For a functor to work with bind2nd, it usually derives from binary_function.
However, making one from scratch is not much work as illustrated in the following.

struct FunctorAdd //takes two parameters, operator() returns the sum of the two.
{
int operator()(const int & i, const int & j) const 
{ return i+j; 
}
typedef int result_type;
typedef int first_argument_type;
typedef int second_argument_type;
};
void Test_bind2nd()
{
int a[] = {0, 2, 3 };
int c = count_if ( a, a + 3, bind2nd(FunctorAdd(), 0) ); //bind2nd is a system adapter in std
//count the ones that are not 0
_ASSERT(c == 2); //this proves FunctorAdd works well with bind2nd
}

Find out the length of array


void TestLengthArray()
{
	enum {E_ARRAY_LEN = 2};
	int *a = new int[E_ARRAY_LEN];
	size_t iSize = _msize(a) / sizeof a[0];
	_ASSERT(iSize == E_ARRAY_LEN); //here we got the length of the array
}

MSDN didn’t mention if _msize can be used for ‘new’; it just seems working.
This is not supported by the standard, but good to know it’s possible at runtime.

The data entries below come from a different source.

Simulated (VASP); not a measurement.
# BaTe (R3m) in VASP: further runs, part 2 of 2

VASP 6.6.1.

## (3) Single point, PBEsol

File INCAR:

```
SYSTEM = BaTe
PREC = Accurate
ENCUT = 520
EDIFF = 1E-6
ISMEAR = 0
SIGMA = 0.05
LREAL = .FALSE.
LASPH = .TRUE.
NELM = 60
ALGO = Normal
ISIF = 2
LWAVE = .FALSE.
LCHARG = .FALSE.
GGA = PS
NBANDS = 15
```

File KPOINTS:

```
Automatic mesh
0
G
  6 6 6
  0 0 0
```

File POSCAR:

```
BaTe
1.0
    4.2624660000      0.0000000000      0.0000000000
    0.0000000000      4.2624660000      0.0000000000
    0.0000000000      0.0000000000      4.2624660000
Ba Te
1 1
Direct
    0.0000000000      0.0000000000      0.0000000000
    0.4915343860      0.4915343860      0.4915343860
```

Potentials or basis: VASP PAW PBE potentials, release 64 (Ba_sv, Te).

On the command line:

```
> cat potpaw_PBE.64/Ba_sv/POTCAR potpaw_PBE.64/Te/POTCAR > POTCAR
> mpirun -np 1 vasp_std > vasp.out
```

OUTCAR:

dynamic_cast requires virtual functions (polymorphic), why?


First of all, if you ALREADY know the cast is safe, static_cast can replace dynamic_cast, even in mutilple inheritance, except virtual inheritance.
Please see this post for why.

struct D: virtual B {...};//have to use dynamic_cast to cast B* to D*

I have to go through a few steps to explain this.
1. dynamic_cast needs access to RTTI (again, the above link says why).
2. RTTI is only accessable through vtable pointer.
3. no virtual functions, no vtable pointer. (RTTI can sit right above vtable)
4. Conclusion, dynamic_cast needs virtual function.

A minimum iterator template that works with ostream_iterator


This iterator works with std::ostream_iterator to get the container’s content printed to cout.
It’s minimum because it stops working if I take one more element out.
Minimum snippets is best to show how things work under the hood.

template <class T> class CMyContainer 
{
public:
	enum {MAX = 2}; //only hold two elements
protected:
    T maData[MAX];
public:
    CMyContainer<T>(const T& t1, const T& t2) 
	{
		maData[0] = t1; maData[1] = t2; //pre-initialized to only 2 element
	}
    class iterator;
    iterator begin() 
	{ 
		return iterator(0, this); 
	}
    iterator end() 
	{ 
		return iterator(MAX, this); 
	}
};
template <class T> class CMyContainer<T>::iterator
{
    CMyContainer<T> * mpContainer;
    int miIndex;
public:
	typedef std::forward_iterator_tag iterator_category;
	typedef void value_type;
	typedef void difference_type;
	typedef void distance_type;
	typedef void pointer;
	typedef void reference;
    iterator () {}
    iterator (int iIndex, CMyContainer<T> * c): miIndex(iIndex), mpContainer(c) {}
    bool operator==(const iterator & z) 
	{ 
		return miIndex == z.miIndex; 
	}
    bool operator!=(const iterator & z) 
	{ 
		return !operator==(z);
	}
    void operator++() 
	{
		++ miIndex;
    }
    T& operator*()
	{ 
		return mpContainer->maData[miIndex]; 
	}
};

void TestCustomIterator()
{
	CMyContainer<int> b(1, 2);
	CMyContainer<int>::iterator it;
	ostream_iterator<int> o(cout, " ");
	copy(b.begin(), b.end(), o); //this line prints 1 2 (content of b)	
}